The video below is of the swearing in ceremony for the "lehendakari" (term referring to the president of Basque Country which literally means "the first one"). The second half of the video (starting at about 2:30 minutes into the video) shows a swearing in ceremony under the Oak tree of Guernica (also spelled Gernika).
The image below is of the coat of arms for the Gernika-Lumo municipality with the Oak tree front and center. There is a strong link between the governance of the Basque Country and the symbolic tree.
For many centuries local councils would meet under special trees to make regional decisions. Over time these local councils gave way to just one council that meet under the tree in Guernica. By 1512 this one tree and its council came to represent the Basque people as a whole. Obviously these oak trees do not last forever but according to tradition new trees are planted from the acorns of the tree that preceded it.

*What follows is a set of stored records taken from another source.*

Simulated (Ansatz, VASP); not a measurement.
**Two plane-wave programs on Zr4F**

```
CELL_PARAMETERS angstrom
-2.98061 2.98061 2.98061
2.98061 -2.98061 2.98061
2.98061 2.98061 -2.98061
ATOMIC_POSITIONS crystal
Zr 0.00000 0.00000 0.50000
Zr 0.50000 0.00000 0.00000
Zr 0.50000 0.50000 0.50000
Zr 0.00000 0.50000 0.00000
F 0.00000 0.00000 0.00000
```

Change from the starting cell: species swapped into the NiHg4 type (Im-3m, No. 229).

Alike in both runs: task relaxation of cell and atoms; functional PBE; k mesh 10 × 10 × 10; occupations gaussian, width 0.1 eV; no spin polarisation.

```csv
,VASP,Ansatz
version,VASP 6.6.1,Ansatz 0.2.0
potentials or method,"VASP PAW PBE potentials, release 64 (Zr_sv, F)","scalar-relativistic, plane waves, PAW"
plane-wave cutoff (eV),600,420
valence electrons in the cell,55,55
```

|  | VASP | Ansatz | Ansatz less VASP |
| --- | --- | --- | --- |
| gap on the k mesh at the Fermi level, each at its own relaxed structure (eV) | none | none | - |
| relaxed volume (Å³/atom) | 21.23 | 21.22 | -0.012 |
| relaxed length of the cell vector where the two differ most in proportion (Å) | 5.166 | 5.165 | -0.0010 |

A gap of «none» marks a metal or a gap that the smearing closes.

One can only imagine the horror that the Basque people must have felt when in 1937 during the Spanish Civil War the town of Guernica was bombed by the German Condor Legion in support of General Franco. The tree survived the attack but died later of a fungus. The current tree has only been growing since 1986 and was re-located to the site of the original tree in 2005.
Below is the coat of arms for the Basque province of Biscay also with the tree front and center with the shape of a cross in the background and with an oak wreath around the edge.
Oak trees and oak leaves are found on many other symbols representing the Basque people and their ancient culture.